Giving Pledge comprises, at latest count, 57 of the wealthiest individuals and families in the U.S., who make a commitment to give away the majority of their wealth to charitable causes during their lifetime and after their death. As more people join, a parlor game of sorts has erupted, with speculation about which ultra wealthy Americans will make a pledge next, according to The New York Times.

But some observers in the philanthropy sector have different questions about Giving Pledge. Suzanne Muchin, the founder, and Rachel Bellow, a partner, of the Chicago-based consulting firm ROI (for Return on Inspiration) Ventures LLC, wonder what the organization’s intention is. “If it’s to influence, then presumably we need to look at the radiating impact, not just the influence on billionaires,” Bellow said in a phone interview with AdvisorOne.

Muchin (left) noted that Giving Pledge changes the direction U.S. philanthropy is taking, which is toward the masses, anything from micro-giving to President Obama’s fundraising strategy—“the consumer feeling empowered that they actually can make a difference through small acts,” she said. “Ironically Giving Pledge is in the face of that, saying the momentum is going to come from a few of us giving a lot. Clearly, it’s a both/and situation; it’s not a competitive strategy of what’s the right philanthropic pivot foot.”

Muchin and Bellow want philanthropy to begin to pull at the real underlying notion of sacrifice and service. “That isn’t just about money, but skin in the game,” Bellow said.

The women said that Giving Pledge’s annual meeting (during which all who take the pledge “will come together to share ideas and learn from each other,” according to the organization’s Web site) has the potential to be a leverage point. “That could be the most important thing Giving Pledge does,” Muchin said.

She envisages an annual meeting in which the overarching theme is knowledge transfer. “What do we know that’s proprietary to us that only we could know individually because we have positioned our lives at the intersection of money and meaning?” She said the billionaires must be able to extract the essence of what they and their foundations have figured out through mistakes and lessons learned. Or what they want to figure out, the problem they are trying to solve.”

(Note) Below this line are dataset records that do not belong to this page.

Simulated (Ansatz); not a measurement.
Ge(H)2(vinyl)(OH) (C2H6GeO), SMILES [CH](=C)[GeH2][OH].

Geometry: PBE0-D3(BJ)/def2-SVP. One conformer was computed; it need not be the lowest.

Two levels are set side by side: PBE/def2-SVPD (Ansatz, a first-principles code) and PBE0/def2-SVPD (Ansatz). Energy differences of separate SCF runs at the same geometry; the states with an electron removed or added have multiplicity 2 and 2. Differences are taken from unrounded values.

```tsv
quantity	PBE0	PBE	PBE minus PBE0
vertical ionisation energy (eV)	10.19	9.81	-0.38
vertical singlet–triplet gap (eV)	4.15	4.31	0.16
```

Alternatively, the annual meeting could be meaningless if it turns into a dog-and-pony show in which the billionaires simply talk about what they and their foundations do. “It has to be about knowledge; it can’t be about cause,” Muchin said. “It has to be about insight, not about information.”

Bellow (left) observed that most all conversations around charitable giving tend to focus the what of philanthropy. “But what’s really interesting is the how of philanthropy, how it works as a mechanism for change. A white space exists that this annual meeting could fill where they become knowledgeable and then evangelistic about the how of philanthropy, of making a difference, having an impact. How does that work? How do you change behaviors in society? How do we get what we’re doing to matter to others who could similarly do it?”

Muchin noted that ROI Ventures has yet to receive any kind of knowledge product—in the form of an e-mail, a video, a tool—that has come out of the Gates Foundation “that has led me to change the way I think about strategy and philanthropy and impact and the radiating impact in context of what they’ve learned as a foundation.”

The Giving Pledge annual meeting could serve another positive purpose, Bellow said.

Participants could collectively construct an agenda for the coming year against which to measure themselves at the next annual meeting. They would pick a topic with the question: What can only we in this room do that others can’t? Then what are the actions that could come out of this room that could be the kind of measured outcomes we could point to and say: because we made this commitment, because we made this pledge, we were able to accomplish x?

Muchin concluded with an observation about Zuckerberg’s pledge. She said the reason it is newsworthy is because of his age. “He represents the doorway to the next generation.”

She said it could be compelling if Giving Pledge billionaires would strive to redefine success in America for 20 and 30 year olds, inspiring a new sense of urgency and accountability, a way of living their lives day today as business people and philanthropists that could change social norms in the U.S.